Re: Comments on the HTTP/1.0 draft. from Roy T. Fielding on 1994-12-02 (ietf-http-wg@w3.org from October to December 1994)

From: Roy T. Fielding <fielding@avron.ICS.UCI.EDU>
Date: Thu, 01 Dec 1994 17:58:13 -0800
To: Marc VanHeyningen <mvanheyn@cs.indiana.edu>
Cc: http-wg%cuckoo.hpl.hp.com@hplb.hpl.hp.com
Message-Id: <9412011758.aa00432@paris.ics.uci.edu>
Marc VanHeyningen writes:
>[I wrote:]
>>The specified behavior will be "no canonical encoding of the object-body
>>is required before network transfer via HTTP, though gateways may need
>>to perform such canonical encoding before forwarding a message via a
>>different protocol.  However, servers may wish to perform such encoding
>>(i.e. to compensate for unusual document structures), and
>>may do so at their discretion."
> 
> I must not be understanding what you're saying correctly.  Why is
> canonical encoding unnecessary?  Do you really mean that any server,
> on any architecture, can (for example) transmit text files using
> whatever its local system convention for line breaks might happen to
> be (CR, LF, CRLF, whatever) without standardizing it?  How can we be
> passing local forms around between different machines and expect it to
> work reliably?

Yes.  Because (except in very few circumstances) it does work reliably.
I do not know of any server that does canonicalization.  Requiring ALL
servers to parse-and-replace, character-by-character, all text/* content
types is hideously inefficient and not appropriate for HTTP.  Instead,
that decision (of whether or not its needed) should be left up to the
individual platform implementation.

> Yes, I know that pretty much all existing servers run under UNIX and
> just blindly send the UNIX line break without making any effort to
> normalize it, but the spec should document correct behavior, with
> existing behavior mentioned, as it currently is, in the appendix.  The
> current document is a little strange, in that the appendix recommends
> assuming any newline is a line break to tolerate bad servers/clients,
> but nowhere in the document does it seem to say what the *correct*
> behavior is, or why those programs are bad.  I believe strongly that
> the correct behavior is to send things only in canonical form.
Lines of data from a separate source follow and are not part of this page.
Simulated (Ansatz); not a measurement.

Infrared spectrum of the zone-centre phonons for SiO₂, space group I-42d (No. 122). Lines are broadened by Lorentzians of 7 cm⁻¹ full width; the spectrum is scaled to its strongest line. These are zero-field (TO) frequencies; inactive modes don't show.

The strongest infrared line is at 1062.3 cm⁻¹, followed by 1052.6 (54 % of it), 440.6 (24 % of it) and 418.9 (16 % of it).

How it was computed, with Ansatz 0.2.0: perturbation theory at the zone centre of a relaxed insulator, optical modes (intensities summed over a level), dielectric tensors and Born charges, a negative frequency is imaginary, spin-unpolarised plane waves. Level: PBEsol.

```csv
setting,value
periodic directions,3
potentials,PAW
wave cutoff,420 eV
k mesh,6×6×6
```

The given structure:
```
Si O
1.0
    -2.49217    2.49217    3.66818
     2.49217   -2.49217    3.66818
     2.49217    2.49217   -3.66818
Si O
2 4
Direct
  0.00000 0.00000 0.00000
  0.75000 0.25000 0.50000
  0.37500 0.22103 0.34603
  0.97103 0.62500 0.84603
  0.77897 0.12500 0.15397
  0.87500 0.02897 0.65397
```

The alternative is to specify that lines end in LF, and I don't like
that any better.  However, I agree that something should be said in the
spec regarding canonicalization.

> Actually, after thinking about this a little more, I realized the MIME
> encoding model isn't adequate, because HTTP adds a new layer of
> encoding ("Content-Encoding: x-gzip" or the like) and the spec needs
> to explicitly state when that encoding gets done and undone relative
> to canonicalization (if we include that) and CTE.  I think the model
> should specify that content-encoding happens after canonicalization
> but before the CTE, if any (there should be none, of course, normally)
> is applied.

Yes, that should be clarified.

> (Actually, I wouldn't object to outright prohibiting any CTE other
> than clear ones like 7bit, 8bit and binary, but maybe there are
> reasons to allow q-p and base64.)

Clients may wish to support others in order to post newsgroup messages
through a proxy, but that is the only case I can think of.

>>> As near as I can tell, the spec constrains all header values to be
>>> US-ASCII, meaning nothing that is not US-ASCII may be contained in
>>> them.  We might consider permitting non-US-ASCII information in at
>>> least some headers, probably using RFC 1522's model.
>>
>>I'd rather not.  If there is a perceived need for non-US-ASCII information
>>in header field value text and comments (I don't see any), then I think
>>they should only be encoded by gateways during export.
> 
> I don't see an immediate overwhelming need, but it's there.  Plenty of
> people who have names with non-ASCII characters in them like to
> include those names in a From: header, for example.  It's not
> necessarily urgent, but I think it will get used anyway in areas like
> From: that are only used for logging and shouldn't break anything.
> It's not as though it would be legal in URLs or Content-Types or
> anything heavily interpreted, and I don't think it would break any
> existing software.
> 
> I don't see how having them only be encoded by gateways will suffice.
> How would one represent non-US-ASCII information in a header?
> Specifically, how would one indicate what character set is being
> employed, if not by using MIME part 2?  (Yes, it's kind of an ugly
> wheel, but it works and it's backward-compatible.)

I suppose it can be allowed for *text and *ctext.

> Oh, minor nit:  In the date section, the grammar makes the
> Day-of-the-week component of mandatory.  I believe it should be made
> optional, at least in 822/1123 style, since that's how it is in 822
> (not to mention there's no good reason for it to be there, since it
> doesn't provide any machine-useful information and won't normally be
> viewed directly by a human.)

I do not believe in optional portions of fixed-length fields -- they
make parsing things an absolute nightmare.  Besides, this format has
been in practice for a year now and appears to be the best for
interfacing with SMTP and NNTP gateways.


......Roy Fielding   ICS Grad Student, University of California, Irvine  USA
                                     <fielding@ics.uci.edu>
                     <URL:http://www.ics.uci.edu/dir/grad/Software/fielding>
Received on Thursday, 1 December 1994 18:06:41 UTC